Such is the summer, and the best new spots in Houston right now are quite aware of your need to keep casual and play it cool. In fact, the best new places to eat this summer are actually just awesome bars, albeit bars with the added bonus of chef-driven food and, in some cases, a full-on beer garden.
In terms of trends, this isn’t solely a Houston phenomenon. Beer gardens have been popping up in droves from New York to San Francisco for years now, but Houston does have a deeper tradition of the beloved porch-hang than most cities, with its rich history of neighborhood icehouses, though it’s a legacy that’s steadily changing as the city’s demographics do. In 1998, The New York Times reported on the dwindling icehouses of Houston, along with a new customer base that included “a diverse group from construction workers to downtown office workers with cellular phones.”
By 2014, local food writer Nicholas Hall wrote of the modern icehouse: “Mutability is really its defining character” — the ability, that is, to change, to bring the neighborhoods what they want. In 2017 that seems to still ring true, but now it appears to be bleeding over into Houston’s dining scene more than ever before.
“Even if you’re talking about people with money to spend in Houston,” chef Ryan Hildebrand of newly opened FM Kitchen and Bar says, “it’s still oil money. It’s people who might do a high-end steakhouse a couple nights a week, but the rest of the time they want this.”
This being a casual affair, preferably outdoors.
“I’m not sure it’s necessarily a trend,” Better Luck Tomorrow’s Terry Williams even notes. “We’ve had places like Little Woodrow’s doing that sort of thing for a while. I think a lot of spots doing that have just opened all at once.”
Even so, nothing is more perfectly suited for summer dining and drinking than these five new spots, where you can relax inside or out.
FM Kitchen and Bar, 1112 Shepherd
There’s been a big shift to more casual dining,” Hildebrand says. It’s a sunny, breezy day in his brand new restaurant, FM Kitchen and Bar in the Heights. In fact, it’s opening day, but the chef is calm and collected. A woman and her two young kids trickle in, looking for lunch. “You can see it all over America. In New York, and definitely here in Houston.”
Hildebrand closed his fine dining establishment, Triniti, in January 2017 to the shock of the dining community and the restaurant’s regulars, but if there’s any inkling of regret, it remains rather untraceable when he speaks of its closure, shrugging it off with a smile and a kitchen towel slung over his shoulder. He has on an FM Kitchen apron with an FM Kitchen shirt underneath, no button-up required.
Staff buzzes about him. A designer takes measurements for the bocce ball rules signage. A chalkboard notes a few specials. The menu boasts burgers, fried chicken, Salisbury pork chops.

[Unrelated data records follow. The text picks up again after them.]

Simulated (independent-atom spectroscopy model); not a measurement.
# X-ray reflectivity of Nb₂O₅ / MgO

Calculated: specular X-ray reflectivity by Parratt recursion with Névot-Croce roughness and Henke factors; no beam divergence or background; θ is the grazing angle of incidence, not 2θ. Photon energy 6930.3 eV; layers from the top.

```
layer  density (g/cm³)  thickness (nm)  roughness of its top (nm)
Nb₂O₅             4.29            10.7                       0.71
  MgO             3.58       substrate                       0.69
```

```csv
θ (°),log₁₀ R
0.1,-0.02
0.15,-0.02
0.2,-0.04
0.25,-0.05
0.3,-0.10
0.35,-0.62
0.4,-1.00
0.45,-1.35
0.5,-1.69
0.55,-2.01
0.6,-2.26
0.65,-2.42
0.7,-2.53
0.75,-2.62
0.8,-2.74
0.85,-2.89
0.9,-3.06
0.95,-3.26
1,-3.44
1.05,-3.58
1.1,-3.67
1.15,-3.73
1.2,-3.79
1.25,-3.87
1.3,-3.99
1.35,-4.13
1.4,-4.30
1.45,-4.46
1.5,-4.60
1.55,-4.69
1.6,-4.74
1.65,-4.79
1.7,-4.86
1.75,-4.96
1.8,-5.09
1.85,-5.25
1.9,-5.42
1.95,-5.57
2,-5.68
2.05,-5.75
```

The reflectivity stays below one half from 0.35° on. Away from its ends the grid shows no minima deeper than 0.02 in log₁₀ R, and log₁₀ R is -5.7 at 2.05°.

It’s a far cry from the tasting menu at Triniti, a spot that he in fact first turned to New York for inspiration in opening. Chef Daniel Humm’s highly acclaimed 11 Madison Park and Jean-Georges Vongerichten’s ABC Kitchen were two major influences. There weren’t really restaurants in Houston doing that sort of seasonal-tasting, menu-driven dining at the time, he says. “In a way, we were one of the first spots like that to open. When we opened it was just Tony’s and Mark’s. Then within 12 months came Underbelly, Pax, The Pass, Uchi. They just kept coming.”
They still do — high-end dim sum eatery Yauatcha opened just last month in The Galleria, and an upscale Israeli steakhouse, Doris Metropolitan, was announced for the Triniti space itself — and Hildebrand is quick to point out that Triniti’s closure may not be the harbinger of doom that some people want it to be, emblematic of some fine dining bubble that’s about to burst.
“Honestly, we got hit hard by that road construction on Shepherd,” he says. “It was bad. Once you’re off people’s radar, that’s it.”
Hildebrand decided to turn his attention to the FM Kitchen space, which his business partner owns, and bank on a more casual concept that’s family friendly. “Even at these Michelin-starred places in New York you’re now seeing chefs leave to go make pasta or something,” he jokes.
That doesn’t mean preparing a menu of comfort food favorites isn’t as difficult as busting out a nightly tasting menu. “People have ideas about what a burger or fried chicken is. It has to be executed perfectly. There’s a lot that goes into prep.”
His burger actually garnered attention during its debut on Triniti’s bar menu, and in fact, Hildebrand had originally planned to open a burger restaurant inspired by Shake Shack, but realized that FM could allow for much more. The menu reads like the best hits for day drinking accompaniments — queso, frito pie, tots — and the bar itself is ready for high volume with both beer and cocktails on tap, and affordable wines at $7 a glass.
The space is a former graphic shop that was more recently known as a graffiti landmark. Colorful bricks salvaged from the building’s previous life line the entrance and walkways. There’s a graffiti mural in the yard. Another heading to the bar area, and the restaurant space itself has huge warehouse-style windows that roll open, which give it all an open, laid-back feel.
FM Kitchen will likely be known for much more than its burgers. Wonky Power Records is booking live music and DJs for the weekends. Even now, a toddler makes a break for the yard, aiming for the cornhole beanbags.
“I look at it this way,” Hildebrand says. “I live in Oak Forest. I have kids. There are a lot of people who want to bring the family and enjoy some drinks and food. It’s a thing now.”
If you’re not into that family thing, there’s still another gem to look forward to here.
“The smoked ribs are an unexpected hit,” Hildebrand says.